In 1992, this 11-16 comprehensive was one of the first schools in the country to receive a Charter Mark, the award for public service excellence introduced as part of the Government’s Citizen’s Charter initiative. When the time came to re-apply for the award last year, the school was again successful.

Mullion has been taking regular soundings of views of parents, pupils and staff ever since it opened in 1978. It also produces a detailed handbook giving parents and pupils information on everything from the school’s aims and philosophy to its policy on uniform (designed by a parent after consultation with other parents).

This tradition of two-way communication meant the school had little trouble meeting the Charter Mark standards, which stress the importance of keeping customers informed and taking their views into account.

A critical evaluation follows each key event in the life of the school, taking in the perspectives of all those involved. For example, after the school’s biennial careers convention, parents, pupils and employers are all invited to complete an evaluation sheet. Similarly, pupils leaving the school are asked to complete a questionnaire that focuses mainly on personal and social education. Their replies have helped staff develop this part of the curriculum.

Visitors also receive an information leaflet with a pull-out sheet inviting comments and suggestions as to how the school might improve its response to visitors.

Ian Hamilton, Mullion’s head, stresses that the questionnaires the school uses always relate to specific events, activities or processes. “The general ‘are you satisfied with the service?’ type of question seems to me to be bland to a fault,” he says. While there is a great temptation to ask structured questions, he adds, it is often the open-ended invitation to comment that produces the most unexpected and useful replies.

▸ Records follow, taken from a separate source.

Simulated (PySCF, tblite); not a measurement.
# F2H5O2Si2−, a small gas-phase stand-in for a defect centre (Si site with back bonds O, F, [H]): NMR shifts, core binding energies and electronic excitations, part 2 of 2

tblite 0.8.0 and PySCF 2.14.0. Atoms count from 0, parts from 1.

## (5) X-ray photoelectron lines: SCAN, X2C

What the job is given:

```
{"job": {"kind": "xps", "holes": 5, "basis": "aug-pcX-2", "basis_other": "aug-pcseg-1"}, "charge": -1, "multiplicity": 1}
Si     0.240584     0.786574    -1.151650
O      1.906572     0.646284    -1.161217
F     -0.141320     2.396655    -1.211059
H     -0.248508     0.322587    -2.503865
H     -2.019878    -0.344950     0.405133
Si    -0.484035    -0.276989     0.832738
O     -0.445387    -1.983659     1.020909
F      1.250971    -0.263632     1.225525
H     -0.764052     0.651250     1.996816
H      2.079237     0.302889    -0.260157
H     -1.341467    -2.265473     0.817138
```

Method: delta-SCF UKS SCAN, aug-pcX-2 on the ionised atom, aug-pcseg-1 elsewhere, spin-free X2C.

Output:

But Mr Hamilton believes the parents’ forum steering committee of the Mullion School Association provides an even more useful bush telegraph. Meeting once a term, this forum has looked at mixed-ability teaching, sex education and drugs education and other issues which parents have raised.

Like the school’s guiding principles of the “four Cs” - co-operation, courtesy, care and concern - the parents’ forum has been around for much longer than the Citizen’s Charter and Charter Mark schemes. Some schools, it seems, are not new to the concepts behind these and similar customer service initiatives - only the language that shrouds them is new.